Not a Dime’s Worth of Difference

What kind of people does the White House think we are?

By Mark Krikorian

The president visited the Mexican border again this week, in yet another vain attempt to “revive his stalled efforts to overhaul U.S. immigration laws.” The substance of his comments was just warmed-up leftovers, couched in the same old phrases: “comprehensive immigration reform,” “family values did not stop at the Rio Grande,” “they’re doing jobs Americans are not doing,” “I oppose amnesty,” “a practical answer that lies between granting automatic citizenship to every illegal immigrant and deporting every illegal immigrant,” and so on.

This isn’t going to work any better than his many previous attempts to relaunch the amnesty push. But the evolving White House proposal, details of which were leaked recently, is illustrative nonetheless.
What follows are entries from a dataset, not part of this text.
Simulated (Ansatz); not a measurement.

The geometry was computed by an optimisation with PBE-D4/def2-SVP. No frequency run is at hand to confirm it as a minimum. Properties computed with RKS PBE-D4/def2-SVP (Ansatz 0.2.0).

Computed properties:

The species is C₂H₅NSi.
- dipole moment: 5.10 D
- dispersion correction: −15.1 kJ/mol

In a last-ditch effort to get amnesty moving through Congress, the administration is trying come up with a plan that a majority of Senate Republicans will back (the bill approved last year passed only because of overwhelming Democratic support). The specifics of this effort show how the administration appears to have internalized the open-borders side’s caricature of amnesty opponents as mean spirited, foreigner hating, Know Nothing troglodytes, and has crafted its immigration proposal accordingly.

For instance, the White House draft first adopts, and then supersizes, the old McCain-Kennedy bill’s idea of illegals paying a fine to get amnesty. Illegals would be able to work legally under three-year “Z visas,” but they would have to pay $3,500 each time, and a whopping $10,000 to try to get a green card (potentially leading to citizenship). Given new research by Robert Rector of the Heritage Foundation showing that the average low-skilled household (immigrant or native) earns only about $20,000 a year, this would simply be a way of preventing amnestied illegals from ever becoming Americans.

Likewise with the White House proposal for “Y visas” for future foreign-workers. The workers entering as part of this new — and potentially unlimited — immigration flow would not be permitted to bring family members and would never become members of our society, creating a pure Saudi-style guestworker society, with a large and growing class of servile laborers.

In effect, the administration seems to be saying to immigration hawks: “Look, we hate foreigners as much as you do, so trust us!” One shudders to think what an increasingly desperate White House will come up with next as an inducement for conservative support for amnesty; maybe illegals will have to “earn” their new status by chopping off a pinkie finger, or plucking out one of their eyes?

Of course, the president doesn’t actually support any of this — his views on immigration are indistinguishable from those of Ted Kennedy. This is boob bait for immigration hawks, offered to lure enough lawmakers into accepting amnesty and immigration increases in principle, so that negotiations on the price can begin.

But it’s all a charade. The problem with the various immigration proposals is not that they’re not punitive enough; the problem is that they would legalize illegals and increase immigration. In this sense, all the plans being offered are the same in their two essential characteristics — they let the illegals stay and admit even more in the future. Everything else is just window dressing, and some of it pretty ugly window dressing.

What immigration hawks actually want is steady, predictable, unapologetic enforcement of the laws, with an eye toward downsizing the illegal population through attrition, as more and more illegals give up and deport themselves. This would, of course, cause hardship for illegals and their employers, but it would be hardship with a purpose — to reassert control over the immigration system and establish legal status as a labor standard.

The administration’s calculation that it can make amnesty and increased immigration palatable if only they are packaged with enough anti-immigrant measures is an insult to immigration hawks. Our response must be unequivocal: No Amnesty. No Guestworkers. Period.